Irish Independent

Boycott the bad deeds of owners

- Mark Keenan

SEPARATED by just five generation­s from an era in which 10,000 (0.2pc) landlords owned 99pc of Ireland – and just 750 owned more than half of the country’s landmass – we Irish know more than most nations about the substantia­l powers conferred by property ownership. We also realise just how sometimes devastatin­g a set of title deeds can be when wielded immorally as a bludgeon or a crowbar – especially when this happens with the full connivance of the law.

People are often reliant on the owner’s property for rented private accommodat­ion, for rented farming land, workspace or even for employment linked to that property. Property ownership brings responsibi­lity and for the most part Irish laws uphold them.

In the case of Clerys, Gordon Brothers, its immediate previous owners (who vowed to regenerate the famous Dublin department store when they acquired it a few years ago), must have realised the growing power of their property deeds in the context of the overall business package.

This is because they acted more than two years ago to split the property entity out from the retailing entity and to form two separate companies controllin­g each.

This action certainly suggests either an intention or a contingenc­y plan formed early on to enable the future separation of both in what would always be an impossible outcome for the retail business.

Increasing shortages of city living and working spaces have since increased the value of the Clerys building to the degree that Gordons have just walked away with a 100pc profit for taking on what seemed to be a flounderin­g retail business but in reality was a shrewd property investment.

This week Clerys’ new owners, the D2-led consortium, summarily ejected more than 400 workers and summarily evicted 50 small concession businesses with the sort of landlord-led callousnes­s our ancestors would have been familiar with in the 1880s.

The objective has been to capitalise on the property, now split out from the business, to enable a cheaper wind- down of the latter in a process which many believe has stuck two fingers up to the accepted treatment of workers in this country, to voucher holding customers, to scores of client concession businesses and to society as a whole.

By its very perpetrati­on, the D2-led consortium, which now owns Clerys, believes its ice- cold commercial coup will be successful and will bag it a big profit.

The prevailing view is that in the absence of laws broken, Irish society is now powerless to prevent property power being deployed to treat people like this. Not true. Five generation­s ago we found a 100pc Irish-generated “people power” response to this sort of property wielding blackguard­ry. It’s called a boycott. It was announced thus:

“When a man takes a farm from which another has been evicted, you must shun him on the roadside when you meet him – you must shun him in the streets of the town – you must shun him in the shop – you must shun him on the fair green and in the market place, and even in the place of worship, by leaving him alone, by putting him in moral Coventry, by isolating him from the rest of the country, as if he were the leper of old – you must show him your detestatio­n of the crime he committed.”

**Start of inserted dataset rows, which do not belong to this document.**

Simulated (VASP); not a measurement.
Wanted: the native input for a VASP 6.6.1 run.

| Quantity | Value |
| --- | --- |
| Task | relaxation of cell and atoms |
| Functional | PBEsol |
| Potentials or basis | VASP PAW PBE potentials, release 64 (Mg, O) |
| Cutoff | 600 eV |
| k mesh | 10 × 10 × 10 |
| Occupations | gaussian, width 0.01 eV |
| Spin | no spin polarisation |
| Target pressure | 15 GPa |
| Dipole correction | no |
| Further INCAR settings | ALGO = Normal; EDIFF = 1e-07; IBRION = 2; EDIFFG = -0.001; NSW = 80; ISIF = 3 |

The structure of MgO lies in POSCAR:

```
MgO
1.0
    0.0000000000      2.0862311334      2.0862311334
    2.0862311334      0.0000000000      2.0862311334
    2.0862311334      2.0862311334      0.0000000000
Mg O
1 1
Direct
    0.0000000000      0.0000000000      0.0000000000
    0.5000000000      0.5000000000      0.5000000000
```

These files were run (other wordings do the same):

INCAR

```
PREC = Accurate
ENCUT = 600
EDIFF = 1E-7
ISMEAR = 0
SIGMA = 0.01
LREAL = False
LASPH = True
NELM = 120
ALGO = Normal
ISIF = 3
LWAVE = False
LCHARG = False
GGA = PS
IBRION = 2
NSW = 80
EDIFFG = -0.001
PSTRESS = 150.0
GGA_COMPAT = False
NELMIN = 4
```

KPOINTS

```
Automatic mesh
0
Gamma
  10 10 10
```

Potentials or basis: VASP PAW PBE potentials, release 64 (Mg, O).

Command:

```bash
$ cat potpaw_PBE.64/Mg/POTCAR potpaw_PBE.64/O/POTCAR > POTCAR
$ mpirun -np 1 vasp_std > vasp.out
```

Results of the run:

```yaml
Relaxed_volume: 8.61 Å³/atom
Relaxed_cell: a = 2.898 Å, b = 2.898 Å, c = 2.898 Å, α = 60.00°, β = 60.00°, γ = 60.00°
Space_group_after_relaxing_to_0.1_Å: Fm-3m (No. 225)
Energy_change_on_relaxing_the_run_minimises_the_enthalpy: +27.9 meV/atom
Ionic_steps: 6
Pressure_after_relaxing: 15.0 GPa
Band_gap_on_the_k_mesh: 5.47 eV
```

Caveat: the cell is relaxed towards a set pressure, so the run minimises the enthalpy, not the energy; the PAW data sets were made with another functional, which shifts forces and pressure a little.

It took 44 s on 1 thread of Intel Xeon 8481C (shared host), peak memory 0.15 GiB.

Charles Stewart Parnell, one of our best admired moderate democrats, thus summonsed the people’s response to property deed-wielding bullyboys at a Land League event in Ennis on September 19th, 1880. The act of such a community shunning was named after Charles Boycott, a vindictive landlord’s agent in Mayo who appeared to delight in coming up with ridiculous new rules and fines for stricken tenants. The action produced results.

Boycott soon had no one to bring in his crops, to iron his shirts, to cook his food, to deliver his letters, to talk to him in the street, to drive his horse- drawn buggy, to sell him food at the shop, to serve him a drink in the pub. Boycott needed the army to harvest (it cost €10,000 to bring in €500 worth of crops).

By year’s end he had abandoned Mayo in a horse-pulled army ambulance because no one would drive a regular carriage for him. When he arrived at a hotel in Dublin, customers threatened to boycott the building and management asked him to leave. He departed Ireland just days later.

It might be too late for the Clerys workers and the 50 concession businesses stung, but Irish people can show others contemplat­ing such callous deployment of property splitting by distancing themselves from the building in question.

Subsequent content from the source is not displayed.